If a person is facing tough sentencing due to criminal charges, there may be an opportunity to ask for admission in a diversion program instead of a trial. Diversion programs exist as a second choice for some defendants to accept conditions set by the authorities in return for avoiding a major crime on their criminal record and subsequent sentencing. These programs are not available in all cases, but can be particularly attractive choices for some defendants.
Diversion programs are used as an alternative mode of sentencing. A person who accepts the terms of a diversion program may be able to avoid serious crimes on their record, including drug and alcohol charges, for less serious violations or no addition to the record at all. Additionally, they may experience lesser sentencing, which can include the following:
- Community service requirements
- Restitution for any victims of the crime
- Participation in or completion of education programs
- Following instructions to avoid possible criminal temptations.
Violation of the terms of a diversionary program, it should be noted, is likely to result in severe punishment, possibly including a reversion to the original charges.
In the state of New Jersey, the statute of limitations is set at different levels for different crimes. As long as a person’s crime isn’t considered an exemption to the general rule, they may avoid conviction if the prosecution doesn’t work fast enough.

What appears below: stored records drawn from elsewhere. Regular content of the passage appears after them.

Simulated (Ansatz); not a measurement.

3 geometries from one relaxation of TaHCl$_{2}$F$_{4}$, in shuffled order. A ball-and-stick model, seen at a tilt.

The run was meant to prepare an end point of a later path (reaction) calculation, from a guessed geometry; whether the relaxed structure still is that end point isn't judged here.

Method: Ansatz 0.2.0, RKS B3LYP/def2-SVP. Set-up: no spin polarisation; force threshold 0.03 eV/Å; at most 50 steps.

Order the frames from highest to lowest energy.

The rules for the statute of limitations work in the following ways in New Jersey:
- The usual period of time in which prosecution for a crime is possible is 5 years.
- There is no limitation for murder or manslaughter.
- Misconduct from officials has a 7 year limitation.
- Petty offenses run a 1 year limitation.
This time may be effectively extended if a person attempts to flee the authorities.
If you are facing criminal charges and are willing to cooperate with the authorities in exchange for lesser penalties, a diversion program may be right for you. When seeking this option, it is strongly advisable to do so with the assistance of an attorney.